Kopp Disclosure
(John 3:19-21)
@#$%
@#$%
The two Pauls
were my closest friends in seminary; and I still recall asking
simultaneously with Paul G. Watermulder as we recollected over coffee not
long before co-presiding at Paul E. Swedlund's memorial service at Kansas
City's Colonial Presbyterian Church, "I wonder who will preside at the
next service?"
That was 20 years
ago.
I wrote about it
in the 7/19/14 KD that you can review by going to the right column, clicking
on July, and then clicking on "Paul E. Swedlund."
Anyway, I still
recall how we'd ride together on our iron ponies on Friday afternoons after
Greek to New Hope, Pennsylvania across the Delaware River for a mental bath,
played on the best seminary softball team in history, skipped the second hour
of Dr. Metzger's Christology class with about ten others in our last year
to pick up lunch at Hoagie Haven and then watch coeds from the university
rowing team as we joked if the RSV's author/editor proved the virgin birth by
having children, jumped over the fence with Yukon Jack to swim at the
Windsor Apartments pool in the summer on warm midnights, and...did lots of other
things that would have disqualified us from ever getting ordained if
discovered.
:)
@#$%
My first meeting
with the surviving Paul was...a forecast of things to come in our evolving
ministries and devolving denomination.
He was strolling
along with his oldest then his first, stopped me to say hello as I was walking
my dog in the opposite direction who later peed on him in his
bed when I came over to his apartment to wake him up on the day after
Jimmy Carter was elected for the only time, recalled we were in our first
seminary classes together earlier in the day, and then asked, "So what do
you think about all of that virgin birth stuff?"
We got through
that; though I still don't think he's gotten over the reception for franchise moderator
Lamar when I was in front of him in line to greet the figurehead, shook his
hand, and said, "Dr. Lamar, we're so excited to have you on campus; and my
friend Paul here is really excited to meet you because he wants to become
moderator of our denomination someday and wants to ask you how he can make sure
that happens."
:)
Of course, he's
repaid the favor over the years.
The rest is
fraternity that has survived...lots of other things that would have...
@#$%
I'll never forget
meeting his dad David B. Watermulder, senior pastor of the legendary
Philadelphia's Bryn Mawr Presbyterian Church and President of the
Trustees of the even more legendary Princeton Theological Seminary, after
a lecture by Martin E. Marty at his/His church.
I had never seen
a church sooooooo big
that reeked of sooooooo
much...affluence.
Paul referred to
it in his 10/12/14 sermon as "our very high end congregation."
Or as we often
quipped at Princeton, "Somebody's gotta minister to the rich!"

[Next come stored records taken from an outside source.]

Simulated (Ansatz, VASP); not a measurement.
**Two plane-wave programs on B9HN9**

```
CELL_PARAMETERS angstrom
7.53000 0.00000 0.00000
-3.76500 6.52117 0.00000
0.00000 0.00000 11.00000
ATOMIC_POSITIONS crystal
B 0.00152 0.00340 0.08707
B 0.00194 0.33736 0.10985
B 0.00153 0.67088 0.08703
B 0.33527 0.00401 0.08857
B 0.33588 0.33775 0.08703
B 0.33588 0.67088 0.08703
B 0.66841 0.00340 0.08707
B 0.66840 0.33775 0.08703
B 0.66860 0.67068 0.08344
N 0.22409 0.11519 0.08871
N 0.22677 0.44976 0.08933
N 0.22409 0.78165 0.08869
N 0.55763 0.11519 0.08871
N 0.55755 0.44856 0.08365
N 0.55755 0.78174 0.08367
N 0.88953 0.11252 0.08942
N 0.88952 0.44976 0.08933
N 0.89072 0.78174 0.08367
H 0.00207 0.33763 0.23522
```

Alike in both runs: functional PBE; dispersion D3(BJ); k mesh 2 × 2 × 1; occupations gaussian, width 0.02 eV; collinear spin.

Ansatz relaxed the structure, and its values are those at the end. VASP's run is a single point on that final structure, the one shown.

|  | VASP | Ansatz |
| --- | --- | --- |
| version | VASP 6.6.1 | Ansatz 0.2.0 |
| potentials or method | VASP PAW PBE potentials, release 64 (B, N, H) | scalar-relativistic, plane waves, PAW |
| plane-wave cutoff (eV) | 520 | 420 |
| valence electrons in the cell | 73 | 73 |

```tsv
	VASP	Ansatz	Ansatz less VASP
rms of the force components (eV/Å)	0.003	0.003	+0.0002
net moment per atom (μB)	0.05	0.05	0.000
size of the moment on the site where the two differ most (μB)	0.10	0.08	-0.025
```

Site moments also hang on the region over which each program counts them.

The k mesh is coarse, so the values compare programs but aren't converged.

Be that as it was/remains, I
was walking alongside the older Watermulder and blurted, "So where do you
go from here?"
He ignored me.
I deserved it.
I learned from
it.
It was my first
lesson in being cordial by not responding to...fools.
Check out Matthew
7:26 in Greek for more on that.
Confessionally, I
don't think I really fully understood that lesson until October 2011 when God
used time with Eugene to really open up Matthew 15 and 23 for me that is transforming
my whole understanding of undersheperding
faithful to Jesus by the book and only faithful to Jesus by the book.
Maybe that's why I'm so energized for another 20 years...or until I'm
assassinated by a jingoistic mainliner or Muslim.
40+ years.
Symbolic.
And that's the
kinda influence that Paul's dad has continued to have over my life and
ministry.
Annnnnnnd there's one more
lesson that seems appropriate to bring up now; especially as David at the
end of his 94th year begins traveling back home to Jesus.
We were sitting
in Paul's apartment not too long before my dog peed on him and I was going on
and on and on about how awful it is for the government to execute people for
committing crimes that it has assumed warrants capital punishment; thinking I
had been really impressive by saying how sad/wrong it is when we end the
lives of those who confess and repent after the crime and that it would be far
more humane even Christian to let them live the rest of their lives behind
bars.
Concluding this fool needed some
direction, Dr. Watermulder asked rhetorically, "Are you saying someone who
has been born again in prison would be better off in prison for the rest of
their lives than executed for their crimes as
a momentary punishment preceding heaven?"
Whoa.
Sometimes we
forget what this/Church/He is really all about in the end.
@#$%
I was blessed to
have Dr. Watermulder remind me of the most important/essential fact of
Christian faith before I misled people into more of an existential than
eternal relationship with Jesus.
I was blessed to
have Dr. Watermulder help me to avoid the trap that has accelerated the decline
of most of today's far more existentially focused than eternally focused churches.
If I have to
explain that to you, you wouldn't understand anyway.
That's what
happens when you don't spend 99% of your time with Jesus by the book.
Like me - even
more then than now.
I thank God for
Dr. Watermulder who planted that saving seed in my life.
@#$%
Dr. David B.
Watermulder is traveling back home to Jesus.
His son began
that 10/12/14 sermon, "When I spoke with my father last night, he ended
the conversation saying, for the umpteenth time, 'My time has come, I am
finished here. I am ready to die.'"
Paul continued,
"I raise this today because the heart and soul of the Christian faith, the
center of our hope for the future, the engine that drives us to decide to be
people of exceptional character, is the resurrection."
@#$%
Ultimately,
Christianity is about what lasts forever innnnnnnfinitely
more than what happens in time.
Here's a
rhetorical question in tribute to Dr. David B. Watermulder.
If we
concentrated on that/Him, what unites us in
the end, don't you think we wouldn't get sooooooo caught up in and
divided by stuff so fixed in time?
@#$%
Blessings and Love!
1 comment:
Beautiful...Just beautiful.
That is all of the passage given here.